Single Page Applications (SPA) have grown in popularity in the last couple of years with developers for new web applications. AngularJS, ReactJS, and BackboneJS are the most popular JavaScript (JS) applications building SPA. Aside from it being a new toy for web developers to play with, it has many benefits; easy functionality, better structured JavaScript applications, databinding, and its ever so clever rendering. Traditionally, users must wait until all the resources and images are loaded before rendering begins. With JS based websites, pages are dynamically updated on the user’s interaction with the app. This means resources, JavaScript, and pictures are loaded once the user navigates to the page. In theory, this sounds like a new technology that both SEO and web developers can stand behind. But when in play, the ever so clever rendering is proving to be highly problematic. The main issue that concerns SEO is JS based websites are having a difficult time being indexed properly in Google and other search engines.

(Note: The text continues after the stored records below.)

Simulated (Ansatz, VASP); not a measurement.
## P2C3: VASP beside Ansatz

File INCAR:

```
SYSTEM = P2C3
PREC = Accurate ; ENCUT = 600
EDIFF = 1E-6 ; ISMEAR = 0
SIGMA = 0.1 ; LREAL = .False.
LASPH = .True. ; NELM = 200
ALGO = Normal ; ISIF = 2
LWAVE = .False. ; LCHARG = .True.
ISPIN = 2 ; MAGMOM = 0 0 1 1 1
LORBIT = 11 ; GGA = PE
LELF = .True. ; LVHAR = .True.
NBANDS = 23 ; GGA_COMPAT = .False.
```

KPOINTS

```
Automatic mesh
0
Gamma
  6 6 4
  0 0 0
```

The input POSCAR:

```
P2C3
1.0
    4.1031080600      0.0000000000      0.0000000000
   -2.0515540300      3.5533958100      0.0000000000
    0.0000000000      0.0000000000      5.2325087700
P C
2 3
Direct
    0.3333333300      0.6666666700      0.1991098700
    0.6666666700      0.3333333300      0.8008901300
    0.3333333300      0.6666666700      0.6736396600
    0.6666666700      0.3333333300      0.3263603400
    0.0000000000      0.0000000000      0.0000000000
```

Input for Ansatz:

Before we address the issues, we need to first explain how the Googlebot crawls JS websites. The Googlebot does several things when it makes first contact with a website, but it does two main things that concern us the most:

  • Googlebot starts with an initial request for the pre-DOM HTML (This is the website’s static HTML source code and most commonly used for HTML websites. You can view any website’s source code by viewing the page source in your browser.)
  • Googlebot starts to render the post-DOM and the content is loaded (This is the dynamic code that is rendered after JavaScript modifies it based on the user’s interactions with the app)

Once Googlebot has the rendered content, it treats it like the traditional HTML source. This process gives Google two HTML versions of the page:

  1. pre-DOM HTML Source
  2. post-DOM rendered HTML

These two HTML versions can potentially cause problems in how Googlebot is interpreting your website. Google’s JavaScript crawling is fairly new and is not reliable as their HTML crawler. Google can index content rendered by JS but sometimes it doesn’t. Google says “Generally able to render and understand” JS. “Generally” doesn’t sound all assuring and indicates Google can’t render and understand ALL content on JS. It also means that Google is still HTML first.

Another issue that will cause Google bots to not crawl and understand JS websites is time. If too much time passes or something doesn’t go as intended, Googlebot will either turn to the pre-DOM HTML source of the page or leave the site without crawling it.

Common SEO Issues with JS Websites

1. Missing Page Meta Data and Crawl Controls

Googlebot will use the rendered version (post-DOM rendered HTML) but it may refer to the pre-DOM to fill in missing data. Missing information between the two versions can prove to be highly problematic and causation for URLs not to be indexed. We recommend both versions to contain all the necessary information: meta data, page titles, crawl controls, etc. If Googlebot can’t read the JS information from the post-DOM, the pre-DOM will be your backup. And most importantly, both the pre and post-DOM must contain identical data.

2. Inconsistent Versions

Googlebot will also refer to the pre-DOM for any inconsistencies and if both versions don’t match up, this could lead to indexing issues. Meta content, page titles, crawl controls, etc. should mirror one another exactly. We can’t rely on Google to crawl, render, and index all content from a JS page. Keep in mind at all times that Google is still HTML first. We found that Google will try to render and index information found in the post-DOM…however, if it cannot, it will look to the pre-DOM version. Also, you must consider that Google is not the only bot. You also have Bing, Facebook, Twitter, LinkedIn, DuckDuckGo, other SEO and web developer tools, etc. that can’t crawl JavaScript. Having identical versions of pre and post-DOM HTML will help ensure information is crawled correctly when Googlebot fails to read post-DOM HTML and when second tier bots can’t crawl JS websites

3. Clean URLs

Every page needs to have a unique indexable URL if you want it indexed by search engines. A pushState will not create a unique URL as the page needs to be returning a 200 OK server response.

4. Typical HTML Attributes

Continue using typical HTML attributes such as including links in href and images in src attributes. Doing so will help Google recognize internal linking structure and access internal links and images throughout the website.

 

Consider these issues carefully when considering JS based websites for your business. Improperly deploying a JS website without following and understanding HTML standards can lead to search engines not indexing your website or cause rankings to plummet.